Monday 22 February 2021

A Freezer Full of Plums

Welcome to my annual fruit tree harvest report! The title of this post pretty much says it all, but I'll add some more details, as much as for my own future reference as for anything else. This was the second year of doing my 'meshless' fruit growing method. I've decided it's actually a thing and not just laziness!



The first to ripen was the cherry tree, around mid-November. The tree has grown strongly in the last year and I'm very pleased with it. The harvest was bigger than ever before. I'm pretty sure I took a photo of the fruit but I can't find it now. When I say "bigger than ever before", it was about 3 handfuls. I picked them while still underripe and laid them on a tray for a few days to ripen. We ate them with dessert for two nights in a row and then they were all gone. We only lost a few to birds.



The next to ripen was the apricot tree, around mid-December. The harvest was smaller than last year, about twice what you see in the basket in the photo (below). I stewed them and it came out to slightly less than one takeaway container full. I was lucky enough to be able to visit Mum at Christmas, and gave her a small, precious containerful.



I should mention the nectarine tree. It was having an 'off year' (apparently that's a thing). It produced many blossoms, but only two fruit grew from them. Then they were ruined while still only half-grown by the storms we had in December. The weather bureau reported widespread Brown Rot alerts to fruit farmers at that time -- it never occurred to me before that they apply to backyard single-tree gardeners like myself, too!

Last but certainly not least were the plums. They were still too small and hard to be affected by the brown rot, and we had a bumper harvest! despite my severe pruning of the tree last year to prevent it from producing too much. It seems that backfired, hm.
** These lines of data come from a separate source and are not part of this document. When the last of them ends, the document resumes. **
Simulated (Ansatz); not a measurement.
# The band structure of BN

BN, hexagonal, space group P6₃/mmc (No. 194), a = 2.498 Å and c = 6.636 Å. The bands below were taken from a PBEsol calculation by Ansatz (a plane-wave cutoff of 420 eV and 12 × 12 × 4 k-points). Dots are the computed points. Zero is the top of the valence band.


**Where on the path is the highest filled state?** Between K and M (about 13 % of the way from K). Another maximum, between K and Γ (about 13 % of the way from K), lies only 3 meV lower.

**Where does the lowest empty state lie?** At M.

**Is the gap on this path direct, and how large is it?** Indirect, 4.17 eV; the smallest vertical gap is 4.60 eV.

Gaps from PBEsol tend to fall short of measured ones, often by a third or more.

Harvesting fruit is fun -- looking amongst the leaves and selecting the ripest ones, feeling them still warm from the sun, placing them in the basket.



Despite my best efforts, some were eaten by birds. This photo (below) represents probably half of what was lost, but rest assured, it was only a small portion of the total produce! Towards the end, some dropped naturally as well, as I ran out of energy and skipped a couple of days of harvesting and processing.



I made sure to pick up all the dropped and bird-ravaged plums, as if left they might sprout into baby plum saplings. As nice as that sounds, I've learned from experience that it's not such a good thing -- they grow too close to the parent tree, so they need to be dug up (not to mention it makes mowing very difficult) and I never had a single one transfer to a pot successfully. And besides, I already get more plums than I can handle, even with just one tree!



I decided to process all the plums by stewing, bagging and freezing them. I didn't have the energy to make jam, and besides it's too hot in Summer! I can always defrost some and turn them into jam later if I want. I picked enough each day to fill the slow cooker, washed them and cooked them on High for about 2 hours.



I let them cool for a bit, then used the highly sophisticated method of fishing through them with a spoon to remove the stones. Each batch yielded about 3 sandwich-bag-sized bags, and there were 9 batches so that makes.... a lot of plums! Once frozen, they filled up about half the freezer (it needs defrosting, I know!). Once I'm able to visit my family again, they'll be sharing in the bounty. Sometimes when I open the freezer door, I think: if anyone else looked in here, they'd think I was a prepping vampire!



I guess there will be a post on plum recipes coming up soon?